If you’ve ever watched the show, “Intervention” on the A&E channel, you already know that they often don’t end the way the organizers hope they will. I’d like to point you to an intervention in the Bible (Yes there was too an intervention in the Bible…at least one, anyway), that turned out exactly like the Organizer planned it. In fact, it may have been the easiest intervention in history. From what I can tell, interventions are usually a surprise event for the “guest of honor”, who might describe it more as being “blindsided” or “sucker-punched”. I guess it all depends on your point of view.
Anyway, here’s the one I’m talking about:
“The LORD sent Nathan to David. When he came to him, he said, ‘There were two men in a certain town, one rich and the other poor. The rich man had a very large number of sheep and cattle, but the poor man had nothing except one little ewe lamb he had bought. He raised it, and it grew up with him and his children. It shared his food, drank from his cup and even slept in his arms. It was like a daughter to him.
“‘Now a traveler came to the rich man, but the rich man refrained from taking one of his own sheep or cattle to prepare a meal for the traveler who had come to him. Instead, he took the ewe lamb that belonged to the poor man and prepared it for the one who had come to him.’

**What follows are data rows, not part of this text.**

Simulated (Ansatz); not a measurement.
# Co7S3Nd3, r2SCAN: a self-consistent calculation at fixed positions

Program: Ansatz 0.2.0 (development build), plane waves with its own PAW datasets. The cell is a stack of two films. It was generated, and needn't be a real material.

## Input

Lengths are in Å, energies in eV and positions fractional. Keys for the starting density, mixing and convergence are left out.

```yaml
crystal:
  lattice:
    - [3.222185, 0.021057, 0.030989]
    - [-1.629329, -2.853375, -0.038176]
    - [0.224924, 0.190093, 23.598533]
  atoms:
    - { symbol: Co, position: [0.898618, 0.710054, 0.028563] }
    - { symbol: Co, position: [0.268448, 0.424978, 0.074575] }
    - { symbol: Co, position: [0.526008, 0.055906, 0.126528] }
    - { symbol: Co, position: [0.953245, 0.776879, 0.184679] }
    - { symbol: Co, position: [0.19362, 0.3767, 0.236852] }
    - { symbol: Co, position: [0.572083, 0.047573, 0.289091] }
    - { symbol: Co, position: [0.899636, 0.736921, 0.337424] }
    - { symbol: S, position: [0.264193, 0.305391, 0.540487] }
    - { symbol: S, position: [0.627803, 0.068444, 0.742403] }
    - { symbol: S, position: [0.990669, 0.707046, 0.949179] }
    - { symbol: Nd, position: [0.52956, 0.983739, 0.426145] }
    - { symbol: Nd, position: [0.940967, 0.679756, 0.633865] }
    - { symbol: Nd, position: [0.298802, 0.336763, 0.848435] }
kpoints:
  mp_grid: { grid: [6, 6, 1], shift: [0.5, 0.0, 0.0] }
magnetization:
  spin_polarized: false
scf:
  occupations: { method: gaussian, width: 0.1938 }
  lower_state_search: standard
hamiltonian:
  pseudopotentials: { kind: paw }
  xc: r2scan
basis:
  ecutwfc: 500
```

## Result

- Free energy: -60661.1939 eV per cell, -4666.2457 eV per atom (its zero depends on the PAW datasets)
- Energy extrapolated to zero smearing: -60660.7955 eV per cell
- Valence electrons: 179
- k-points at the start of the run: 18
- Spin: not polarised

“David burned with anger against the man and said to Nathan, ‘As surely as the LORD lives, the man who did this must die! He must pay for that lamb four times over, because he did such a thing and had no pity.’
“Then Nathan said to David, ‘You are the man! This is what the LORD, the God of Israel, says: “I anointed you king over Israel, and I delivered you from the hand of Saul. I gave your master’s house to you, and your master’s wives into your arms. I gave you all Israel and Judah. And if all this had been too little, I would have given you even more. Why did you despise the word of the LORD by doing what is evil in his eyes? You struck down Uriah the Hittite with the sword and took his wife to be your own. You killed him with the sword of the Ammonites. Now, therefore, the sword will never depart from your house, because you despised me and took the wife of Uriah the Hittite to be your own.”
“‘This is what the LORD says: “Out of your own household I am going to bring calamity on you. Before your very eyes I will take your wives and give them to one who is close to you, and he will sleep with your wives in broad daylight. You did it in secret, but I will do this thing in broad daylight before all Israel.”’” I Samuel 12:1-12
Wow! That is really direct and to the point. Most interventions are very carefully worded. They are filled with something called an “‘I’ statement”. (And no, that’s not a bank statement you get on the computer.) An “I statement” is a way of helping people say things to each other without making accusations. For example: instead of “You never make your bed!”, you’d say something like this: “I get angry when I see you didn’t make your bed.”
That being said, Nathan and God did not worry about using “I statements.” What Nathan did do though was start off with a parable to side step a lot of what would surely have been defensiveness and denial. Using the parable also put David in a position to see what he had done the way God saw it.
The instant that Nathan said,
“You are the man”, David;s heart was broken. “Then David said to Nathan, ‘I have sinned against the LORD.’
“Nathan replied, ‘The LORD has taken away your sin. You are not going to die.’” I Samuel 12:13
Did you catch that? The exact moment that David admitted his sin, God forgave that sin. No dramatic music, no special effects, just forgiveness. When David quit concealing his sin, his sin was covered. One step, done.
We try to make things so complicated, and somethings are, but this isn’t.
Here it is from David, himself:
“Blessed is the one whose transgressions are forgiven, whose sins are covered.
“Blessed is the one whose sin the LORD does not count against them and in whose spirit is no deceit.
“When I kept silent, my bones wasted away through my groaning all day long.
“For day and night your hand was heavy on me; my strength was sapped as in the heat of summer.
“Then I acknowledged my sin to you and did not cover up my iniquity. I said, ‘I will confess my transgressions to the LORD.’ And you forgave the guilt of my sin.
“Therefore let all the faithful pray to you while you may be found; surely the rising of the mighty waters will not reach them.
“You are my hiding place; you will protect me from trouble and surround me with songs of deliverance.
“I will instruct you and teach you in the way you should go; I will counsel you with my loving eye on you.
“Do not be like the horse or the mule, which have no understanding but must be controlled by bit and bridle or they will not come to you.
“Many are the woes of the wicked, but the LORD’s unfailing love surrounds the one who trusts in him.
“Rejoice in the LORD and be glad, you righteous; sing, all you who are upright in heart!” Psalm 32
David learned the hard way that having your sins hidden is not at all the same as having them covered by Jesus’ forgiveness.
The question we have to ask ourselves right now is, “What am I trying to hide from Jesus?” Wouldn’t we so much rather have whatever it is covered by Jesus’ robe of righteousness so that we can stand before God with nothing to hide?